Algo.betweenness.sampled (RA-Brandes Algorithm): Out of memory error : help requested

ammubharatram · January 24, 2019, 2:44pm

Hi, following the example here in manual of algorithms of neo4j, I tried running the RA- Brandes algorithm for betweenness centrality for specific nodes , within 2 sets of relationships:

MATCH  (cust:Customer)-[:LINKED_TO_BENF]->(benf:Beneficiary), (cust:Customer)-[:LINKED_TO_ORIGINATOR]-> (orig:Originator)
WHERE toFloat(cust.CUSTOMER_RISK_SCORE_SCALED) >0
WITH collect(orig) AS origs LIMIT 100
CALL algo.betweenness.sampled.stream('origs','LINKED_TO_ORIGINATOR',  {strategy:'degree',direction:'in'}) YIELD nodeId,centrality
MATCH (orig:Originator) WHERE id(orig) = nodeId
//Measuring shortest path between customers connected to each originator
RETURN orig.id as originator,centrality order by centrality desc LIMIT 25

Before coming to the above query:

I tried running it without a limit in the number of nodes (originators)
with strategy of sampling as 'random'.

The query produces out of memory error:

Details:

I have 7091 "Customer" nodes , 452 "Originator" nodes and 1073 "Beneficiary" nodes. I am limiting the number of (Originator) nodes to consider to 100 (at least what I understand as per the query above) . I also ask for degree centrality of just 25 'Originator' nodes.

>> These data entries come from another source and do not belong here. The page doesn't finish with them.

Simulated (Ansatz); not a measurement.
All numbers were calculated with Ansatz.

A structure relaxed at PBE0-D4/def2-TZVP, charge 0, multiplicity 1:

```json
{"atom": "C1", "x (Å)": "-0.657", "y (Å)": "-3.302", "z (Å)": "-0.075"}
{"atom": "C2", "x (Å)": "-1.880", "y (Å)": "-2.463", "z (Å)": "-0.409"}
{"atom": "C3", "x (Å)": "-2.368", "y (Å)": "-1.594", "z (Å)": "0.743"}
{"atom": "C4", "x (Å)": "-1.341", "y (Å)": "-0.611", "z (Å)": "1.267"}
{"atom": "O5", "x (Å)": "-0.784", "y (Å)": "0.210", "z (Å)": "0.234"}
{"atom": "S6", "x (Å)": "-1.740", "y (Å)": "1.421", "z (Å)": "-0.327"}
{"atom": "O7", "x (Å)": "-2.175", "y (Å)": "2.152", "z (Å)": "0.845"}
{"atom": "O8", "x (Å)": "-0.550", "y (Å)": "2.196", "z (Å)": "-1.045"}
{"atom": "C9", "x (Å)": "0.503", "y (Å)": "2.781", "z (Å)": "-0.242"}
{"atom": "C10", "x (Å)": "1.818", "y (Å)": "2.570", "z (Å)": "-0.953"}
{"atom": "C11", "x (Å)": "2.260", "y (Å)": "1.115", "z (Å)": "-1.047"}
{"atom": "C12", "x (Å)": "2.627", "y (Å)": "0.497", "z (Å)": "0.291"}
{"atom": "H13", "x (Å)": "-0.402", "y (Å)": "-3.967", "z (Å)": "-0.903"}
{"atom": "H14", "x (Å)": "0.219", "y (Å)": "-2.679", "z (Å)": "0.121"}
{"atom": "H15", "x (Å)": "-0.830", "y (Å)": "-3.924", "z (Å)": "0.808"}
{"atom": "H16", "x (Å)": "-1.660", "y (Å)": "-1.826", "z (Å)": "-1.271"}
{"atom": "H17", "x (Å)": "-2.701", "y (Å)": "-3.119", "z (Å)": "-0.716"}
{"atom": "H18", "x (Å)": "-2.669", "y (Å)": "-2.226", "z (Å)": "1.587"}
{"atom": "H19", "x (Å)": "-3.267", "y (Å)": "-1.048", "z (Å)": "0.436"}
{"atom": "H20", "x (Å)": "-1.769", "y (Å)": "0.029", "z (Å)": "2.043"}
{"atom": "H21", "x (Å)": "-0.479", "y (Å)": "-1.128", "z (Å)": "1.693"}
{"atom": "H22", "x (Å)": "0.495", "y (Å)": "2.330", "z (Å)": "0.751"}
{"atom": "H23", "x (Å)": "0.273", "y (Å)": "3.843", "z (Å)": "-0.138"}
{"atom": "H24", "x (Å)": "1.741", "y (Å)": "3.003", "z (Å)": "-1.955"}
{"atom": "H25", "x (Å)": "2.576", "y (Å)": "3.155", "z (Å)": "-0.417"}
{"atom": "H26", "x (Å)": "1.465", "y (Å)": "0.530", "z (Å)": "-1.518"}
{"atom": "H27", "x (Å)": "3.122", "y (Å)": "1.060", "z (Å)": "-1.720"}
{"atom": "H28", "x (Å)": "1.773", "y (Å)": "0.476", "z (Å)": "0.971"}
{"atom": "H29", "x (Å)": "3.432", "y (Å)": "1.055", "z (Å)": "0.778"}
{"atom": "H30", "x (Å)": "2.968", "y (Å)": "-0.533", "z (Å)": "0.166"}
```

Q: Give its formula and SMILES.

I already use max heap size of 12G and page cache size of 5G. I don't think my system supports any more (it has 16GB RAM). Any ideas on what am I missing? Is LIMIT 100 the way to limit the number of nodes explored? At least, getting the centrality for 100 nodes would be a good initial success.

Ideally, my goal is to get betweenness centrality for all "Originator" nodes looking at the network connected to 'Customer' nodes and 'Beneficiary' nodes using the 2 relationships asked to be matched.

Thanks in advance!

michael.hunger · January 26, 2019, 12:50pm

Where does that syntax come from?
Isn't the first parameter a label according to the docs:

So origs will be treated as a label which is not found and so it will use all nodes in the graph.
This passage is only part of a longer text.